Workshop implementation and follow-up


The following sections describe how to implement the Solution performance workshop and then conduct follow-up sessions for more in-depth information.

Solution performance workshop participants

The Solution performance workshop covers a wide range of areas that will involve many different roles on the project team and those who will be using or supporting this solution. Additionally, you will need resources that manage other systems that have dependencies to this solution. In general, participants will fall under these categories:

  • Representatives from the business who are subject matter experts and can articulate key business processes and expectations on performance and responsiveness of the system.
  • Representatives from the business and the technical team who can articulate the non-functional requirements.
  • Implementation team members (customer and implementation partner) with intimate knowledge of the design and implementation methods that are used for configuration, customization, integration, and other aspects of the solution that will be the focus of the Solution performance review.
  • The testing team that will conduct the performance tests.
  • IT administrators who can provide information on the environment/tenant strategy and assist with setting up environments for performance testing.

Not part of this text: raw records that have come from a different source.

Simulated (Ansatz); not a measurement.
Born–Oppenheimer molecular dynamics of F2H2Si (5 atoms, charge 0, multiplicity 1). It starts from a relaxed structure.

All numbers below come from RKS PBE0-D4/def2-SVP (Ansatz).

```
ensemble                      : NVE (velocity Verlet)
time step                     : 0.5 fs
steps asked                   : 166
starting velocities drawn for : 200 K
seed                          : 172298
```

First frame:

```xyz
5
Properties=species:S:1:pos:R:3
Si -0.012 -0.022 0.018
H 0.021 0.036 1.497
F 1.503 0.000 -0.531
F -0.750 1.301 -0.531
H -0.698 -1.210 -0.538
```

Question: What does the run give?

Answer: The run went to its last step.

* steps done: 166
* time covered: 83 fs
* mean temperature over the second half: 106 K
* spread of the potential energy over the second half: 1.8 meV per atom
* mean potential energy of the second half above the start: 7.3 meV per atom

Even for technical discussions, it might still make sense to have business representation so that participants are aware of the impact on their requirements for performance. Scenarios might exist where non-functional requirements are difficult to meet unless the business scope is changed. Because of these scenarios, it is important for business representatives to understand the technical implications so that they can make better decisions when analyzing the need and priority of requirements.

Implement the Solution performance workshop

The Solution performance workshop will be facilitated by the solution architect, but the expectation is that the implementation team will present the solution performance related information. Each section of the agenda should be assigned an owner within the implementation team. At the beginning of each session, that owner should present an overview or summary of the scope and plans, including designs that apply to that aspect of the solution. The team should plan for that summary to take between 25 to 50 percent of the allotted time, but no more. The remainder of the time should be reserved for questions and answers with the solution architect.

The implementation team leadership should work with the solution architect ahead of the workshop to shape the agenda and timings for each session. Depending on the state and complexity of the solution, different sections might require more or less time. While the baseline plan is to conduct the workshop in 2 to 4 hours, that time can be flexible (to a certain extent) to accommodate the implementation.

Time management in the Solution performance workshop is critical. The top priority for the workshop is to get through all relevant content, which should be prioritized over going too in depth in any one session. If the conversation becomes extensive, and you are running out of time to cover the breadth of the subject, you should expect that the solution architect will table the detailed conversations for follow up in a more in-depth workshop.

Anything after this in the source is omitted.